Re: [PERFORM] Hypothetical suggestions for planner, indexing

From
Dennis Björklund
Date:
On Tue, 6 May 2003, Tom Lane wrote:

> > It would be nice to add support for multi-column IN..
> > WHERE (a, b, c) IN (SELECT a, b, c ...)
>
> RTFM...

Maybe he did read the manual:

6.15.3. IN (subquery form)

expression IN (subquery)

The right-hand side of this form of IN is a parenthesized subquery, which
must return exactly one column.

--
/Dennis


Re: [PERFORM] Hypothetical suggestions for planner, indexing improvement

From
"Jim C. Nasby"
Date:
On Tue, May 06, 2003 at 09:45:07AM -0400, Tom Lane wrote:
> "Jim C. Nasby" <jim@nasby.net> writes:
> > It would be nice to add support for multi-column IN..
> > WHERE (a, b, c) IN (SELECT a, b, c ...)
>
> RTFM...

As someone pointed out, the documentation says you can't. In this case
the docs are wrong (I've added a note).

> > BTW, does postgresql handle IN and EXISTS differently?
>
> Yes.
>
> > Theoretically if the optimizer was good enough you could transform one
> > to the other and not worry about it.
>
> No.  They have different responses to NULLs in the subselect result.

They appear to operate the same... what's different?
--
Jim C. Nasby (aka Decibel!)                    jim@nasby.net
Member: Triangle Fraternity, Sports Car Club of America
Give your computer some brain candy! www.distributed.net Team #1828

Windows: "Where do you want to go today?"
Linux: "Where do you want to go tomorrow?"
FreeBSD: "Are you guys coming, or what?"


"Jim C. Nasby" <jim@nasby.net> writes:
> On Tue, May 06, 2003 at 09:45:07AM -0400, Tom Lane wrote:
>> RTFM...

> As someone pointed out, the documentation says you can't. In this case
> the docs are wrong (I've added a note).

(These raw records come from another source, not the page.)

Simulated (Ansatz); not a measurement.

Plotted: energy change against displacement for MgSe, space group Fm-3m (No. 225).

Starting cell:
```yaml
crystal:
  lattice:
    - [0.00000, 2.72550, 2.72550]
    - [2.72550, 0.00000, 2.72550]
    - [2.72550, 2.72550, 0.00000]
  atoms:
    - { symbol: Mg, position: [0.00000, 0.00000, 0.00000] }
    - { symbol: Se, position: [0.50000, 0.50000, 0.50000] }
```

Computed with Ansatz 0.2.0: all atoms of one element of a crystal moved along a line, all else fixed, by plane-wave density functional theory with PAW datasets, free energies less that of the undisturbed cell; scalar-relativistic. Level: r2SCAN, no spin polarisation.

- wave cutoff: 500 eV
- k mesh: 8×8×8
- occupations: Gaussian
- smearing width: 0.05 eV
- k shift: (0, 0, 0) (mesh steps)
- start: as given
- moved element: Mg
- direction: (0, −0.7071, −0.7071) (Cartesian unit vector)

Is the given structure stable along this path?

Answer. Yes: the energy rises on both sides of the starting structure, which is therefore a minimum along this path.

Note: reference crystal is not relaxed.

Perhaps you should have read to the end of the section.

>>> BTW, does postgresql handle IN and EXISTS differently?
>>
>> Yes.
>
> They appear to operate the same... what's different?

Supposing that tab1.col1 contains 1, NULL, 2, then for an outer
table row where col2 = 42

    WHERE outer.col2 IN (SELECT col1 FROM tab1)

will yield NULL (not FALSE).  But

    WHERE EXISTS(SELECT * FROM tab1 WHERE col1 = outer.col2)

will yield FALSE (not NULL).

The distinction doesn't matter at the top level of WHERE, but it
matters a lot underneath a NOT ...

            regards, tom lane


Re: [PERFORM] Hypothetical suggestions for planner, indexing

From
Dennis Björklund
Date:
On Wed, 7 May 2003, Tom Lane wrote:

> > As someone pointed out, the documentation says you can't. In this case
> > the docs are wrong (I've added a note).
>
> Perhaps you should have read to the end of the section.

Oh, you are right (of course). It is documented later on in that section.

I guess it's specified in the SQL spec, but how come a tuple is not an
expression? If it had been an expression the first part of that section
would still apply, which is why I just read the first part.

--
/Dennis


Re: [PERFORM] Hypothetical suggestions for planner, indexing improvement

From
"Jim C. Nasby"
Date:
> Supposing that tab1.col1 contains 1, NULL, 2, then for an outer
> table row where col2 = 42
>
>     WHERE outer.col2 IN (SELECT col1 FROM tab1)
>
> will yield NULL (not FALSE).  But
>
>     WHERE EXISTS(SELECT * FROM tab1 WHERE col1 = outer.col2)
>
> will yield FALSE (not NULL).
>
> The distinction doesn't matter at the top level of WHERE, but it
> matters a lot underneath a NOT ...

OK, but even if a true transform can't be done, couldn't they share the
same set of code to fetch the data for the subquery? Going back to my
original post, I tend to use IN only in cases where I think the subquery
will return a small result-set, and use EXISTS elsewhere. Presumably,
the subquery for an IN will only be run once, while EXISTS will be run
as an inner-loop (I'm guessing here, I could be wrong). It might be
useful if the subquery was executed based on how many rows it
would/might return.
--
Jim C. Nasby (aka Decibel!)                    jim@nasby.net
Member: Triangle Fraternity, Sports Car Club of America
Give your computer some brain candy! www.distributed.net Team #1828

Windows: "Where do you want to go today?"
Linux: "Where do you want to go tomorrow?"
FreeBSD: "Are you guys coming, or what?"


Re: [PERFORM] Hypothetical suggestions for planner, indexing

From
Tom Lane
Date:
=?ISO-8859-1?Q?Dennis_Bj=F6rklund?= <db@zigo.dhs.org> writes:
> I guess it's specified in the SQL spec, but how come a tuple is not an
> expression? If it had been an expression the first part of that section
> would still apply, which is why I just read the first part.

Well, if you want to think of "(42, 'foo')" as being an expression then
I suppose it could be considered to be all one syntax.  Personally I
think that'd be more confusing rather than less so.

Another alternative is to put both syntax summaries at the top of the
subsection, and combine the two textual descriptions into one.

This is the wrong place for this discussion, though.  If you want to
have a go at rewriting the section, why not put up a sketch on
pgsql-docs and see if people like it?

            regards, tom lane